He talks tough on Iran, likes U.S. President George W. Bush and wants quotas on immigrants. And he's French.

The frank-talking President Nicolas Sarkozy is out to puncture stereotypes about ivory tower French leaders as he makes his United Nations debut this week, enshrining a new foreign policy that slides Paris closer to Washington on key world hot spots.

Sarkozy's differences with the United States - over global warming, in particular - may make a mark on world diplomacy, too, at this year's U.N. General Assembly.

American eyes will be on the conservative Sarkozy as much for his U.S.-friendly attitude as for his policies. It has been a long time since U.S. officials so eagerly awaited a French president - following a long chill under Iraq-war-opponent Jacques Chirac and decades of differences over issues from Middle East peace to European communism.

"It's an excellent relationship," U.S. Secretary of State Condoleezza Rice said Friday after talks with French Foreign Minister Bernard Kouchner. "I think there are many, many things that France and the United States are going to be able to do together."

Such comments set many French people on edge; those who say Sarkozy is compromising France's perceived moral authority in world affairs to earn Bush's approval. They will closely watch Sarkozy's reception at the United Nations, a place where Chirac was widely admired for his talk of a "multilateral" - meaning less U.S.-dominated - world.

"Allies, not aligned" is how French officialdom is describing its relations with Washington, careful not to alienate voters who remain skeptical, even fearful, of standing too close to U.S. policy in Iraq and beyond.

Bush and Sarkozy will not meet one-on-one, but will see each other at the General Assembly. They met before Sarkozy's election in May, and twice since - and Sarkozy's spokesman, David Martinon, said a trip to Washington is expected soon.

Sarkozy has called himself "a friend of Israel," distinguishing himself from what many have claimed were pro-Arab leanings by Paris. He has taken a tougher line on Russia and China than have his predecessors.

Sarkozy's outspoken and English-speaking foreign minister has gone even further.

While Chirac was warning Washington against invading Iraq in 2003, Kouchner said deposing Saddam Hussein was not a bad idea. Last week, Kouchner shocked many Europeans by saying the world should prepare for the possibility of war in Iran.

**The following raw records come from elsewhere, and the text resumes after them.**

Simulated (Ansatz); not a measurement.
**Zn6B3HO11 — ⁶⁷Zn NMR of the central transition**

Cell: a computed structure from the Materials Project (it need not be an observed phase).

While he and Sarkozy later toned down the remarks, they both want stronger sanctions over Iran's refusal to halt nuclear activities - a crucial topic at the U.N. assembly.

Kouchner also has U.N. experience, as administrator in Kosovo, that may smooth the way for his boss in New York.

Sarkozy was relatively untested on the world stage before his election, and faces a packed schedule of bilateral meetings Monday and Tuesday that could prove sensitive.

He starts with climate change, delivering a speech on behalf of the European Union likely to demand a more rigorous world push against polluters. Sarkozy has berated the United States for not taking the global lead on fighting global warming.

Sarkozy will talk with Afghan President Hamid Karzai about continuing violence that ensnared a new French victim on Friday.

Sarkozy also meets Turkish Prime Minister Recep Tayyip Erdogan, whose bid to join the European Union is a dream Sarkozy does not want fulfilled.

German Chancellor Angela Merkel, Colombian President Alvaro Uribe and Brazilian President Luiz Inacio Lula da Silva are on Sarkozy's agenda, too.

Sarkozy, meanwhile, has become an inadvertent player in the U.S. presidential election campaign.

Republican candidates, especially, are enamored of Sarkozy's stunning approval ratings and are studying his strategy for winning over French voters - famously attached to their welfare protections - despite pledges of risky labor reforms and costly tax cuts.